By Randy Myers
The stable value industry sailed through the financial crisis of 2008 with minimal disruptions. Market-to-book-value ratios for the average stable value fund fell during the market downturn and have since recovered on average to better than 100 percent. Throughout the market volatility of the past three years, investors in stable value funds continued to enjoy steady returns that outperformed those available from money market funds.
Still, banks and insurance companies that issue stable value wrap contracts–contracts that assure investors they can withdraw their money at book value under certain circumstances, even if a fund’s market value declines–were chastened by the turmoil in the financial markets. After seeing some of the underlying bond portfolios decline, some wrappers concluded that the wrap business was putting them at more risk than previously imagined. Some, wrap providers, for a variety of reasons, even exited the business.

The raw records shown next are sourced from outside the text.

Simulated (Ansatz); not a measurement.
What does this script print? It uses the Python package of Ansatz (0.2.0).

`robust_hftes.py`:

In the aftermath, many of the remaining wrap providers have been revisiting the terms of their contracts: raising prices, imposing stricter investment guidelines on stable value managers, and tightening rules that spell out how investors can switch in and out of stable value funds and competing investments, especially during periods of rising interest rates.
All this has prompted stable value managers and some investment consultants to warn that wrap providers must be careful that their efforts don’t drive retirement plan sponsors to remove stable value funds from their 401(k) plans.
“I don’t think it’s fair to assume sponsors as a group will continue to accept ever-increasing requirements on the asset class,” Winfield Evans, leader of investment strategy for Aon Hewitt’s defined contribution outsourcing business, told participants at the 2010 SVIA Fall Forum. “Some will, some won’t,” he said.
“There are wrap contracts out there that have decent and good terms, and then there are some in a grey area, and then there are some that, from our perspective, provide very little coverage,” added Steve Ferber, a senior vice president and investment strategist for fixed income manager PIMCO, during a roundtable discussion of stable value issues that closed out the Fall Forum. “Someday, sponsors are going to be surprised by how little protection there is in some of those contracts.”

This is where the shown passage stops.